Situated in the corner of Goodman Gallery’s Viewing Room, is Brett Charles Seiler’s latest installation. Black walls and a raised floor demarcate the unenclosed ‘Closet’. The title, a play on the notion of ‘being in the closet’, is just one of the many overt references made in the show. Described by the artist as a “coming of age narrative”, Seiler claims to thematically engage longing, distance and nostalgia.
At first glance, the installation, peppered with painted works both small and large, seems intriguing. A mélange of text and image seem to escape the confines of the canvas – with words about god and heaven strewn about. The floor features the dusty grain of thinly laid footprints which carefully navigate their way around the works. Forms are rendered in bed with shadows and while the embrace between lovers depicted in the figurative paintings is tender, I find other aspects of the installation troubling.

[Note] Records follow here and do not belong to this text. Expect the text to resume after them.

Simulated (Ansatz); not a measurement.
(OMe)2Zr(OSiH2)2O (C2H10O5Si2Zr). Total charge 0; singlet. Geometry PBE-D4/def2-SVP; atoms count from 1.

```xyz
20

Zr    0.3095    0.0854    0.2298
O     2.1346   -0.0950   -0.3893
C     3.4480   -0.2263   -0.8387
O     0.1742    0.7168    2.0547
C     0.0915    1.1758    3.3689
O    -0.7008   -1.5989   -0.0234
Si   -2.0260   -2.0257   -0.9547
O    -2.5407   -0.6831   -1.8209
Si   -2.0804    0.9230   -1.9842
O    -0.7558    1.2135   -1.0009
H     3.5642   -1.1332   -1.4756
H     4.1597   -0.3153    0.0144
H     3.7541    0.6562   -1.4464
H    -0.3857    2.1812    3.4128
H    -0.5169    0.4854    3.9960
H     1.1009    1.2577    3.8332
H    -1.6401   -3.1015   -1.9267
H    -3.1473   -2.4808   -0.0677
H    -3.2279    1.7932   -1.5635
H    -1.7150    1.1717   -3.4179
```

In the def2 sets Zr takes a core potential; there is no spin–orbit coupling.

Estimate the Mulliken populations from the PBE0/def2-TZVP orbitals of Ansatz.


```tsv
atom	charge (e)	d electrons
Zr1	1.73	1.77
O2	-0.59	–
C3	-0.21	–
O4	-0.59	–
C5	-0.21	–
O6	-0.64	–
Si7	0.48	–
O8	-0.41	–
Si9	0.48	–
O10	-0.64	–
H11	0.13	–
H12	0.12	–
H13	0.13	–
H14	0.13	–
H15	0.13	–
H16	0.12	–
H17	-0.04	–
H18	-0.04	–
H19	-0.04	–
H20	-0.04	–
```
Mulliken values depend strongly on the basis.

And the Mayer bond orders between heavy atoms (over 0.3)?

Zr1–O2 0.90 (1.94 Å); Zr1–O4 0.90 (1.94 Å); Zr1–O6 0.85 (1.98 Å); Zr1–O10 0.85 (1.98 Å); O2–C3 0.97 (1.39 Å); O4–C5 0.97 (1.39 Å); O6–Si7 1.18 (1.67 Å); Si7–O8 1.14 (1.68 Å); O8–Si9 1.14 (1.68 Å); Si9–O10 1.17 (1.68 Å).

Upon closer inspection, the chalky white scribblings denote phrases like, “boys avoiding their fathers”, which does perhaps provide an entry point to a valuable and necessary conversation around masculinity. However, it is simply left there, inscribed on the floor. Other sentiments including, “Gays can’t reach heaven” and “Gay god tell me you’re out there” clearly speak to a yearning around acceptance in religious spaces – despite drawing on a similar rhetoric of said spaces. It is undeniable that the process of ‘coming out of the closet’ is often a difficult and even traumatic for many people. However, what concerns me is the particular narrow lens and frame of reference depicted in this exhibition.
I’m always weary of nostalgia. A longing for what, exactly? Nostalgia often is tied more to an anxiety about the present/future than it has anything to do with the past. In the installation, an outline of a milk glass is drawn on the floor besides the words, “Harvey’s Milk”. This reference is to Harvey Milk, the first openly gay elected official in the history of California. As an activist for gay rights, his career in politics was short lived after being assassinated in the late 70s. Allen Ginsberg and his poem ‘Howl’ (1954-1956) is in the minds of many considered a literary masterpiece, and too is referenced by Seiler. While both of these men are notable icons in their own right, their presence in the work points squarely to the kind of experience Seiler longs after. A white-washed romanticised fiction, waiting for a Kill All Your Darlings moment that is never going to come.
Furthermore, there is great danger in idealising these kinds of exclusionary histories – ones without any acknowledgement of the black and brown queer people who paved the way for LGBTQIA+ rights. There is further evidence of this in a chalk outline of the rainbow flag and adjacent, “You can’t spell flag without fag”. This sentiment further centres Seiler’s experience in the community. In addition, the hand-drawn flag outline is missing a colour – which perhaps is just a metaphor for the queer erasure in this installation. In another work, Seiler writes, “I’m sad about the TV because I never saw gay people on there”. In a sense there is great irony that the artist reproduces the same absence he critiques.
The only ‘nod’ to the queer community is a painted work entitled, Lesbians Are The Veterans Of The Gay Community (2019). On the one hand, this a gesture of acknowledgement, on the other, the discourse has developed beyond this and it reads as trans-exclusionary. While I appreciate that we should only speak from a place of our own experience, and it is not my intention to police the artist’s mode of expression, the show illustrates a lack of awareness of Seiler’s positionality. Had ‘Closet’ in fact been a closet, then perhaps all the problematic aspects of this installation would have stayed veiled in the dark.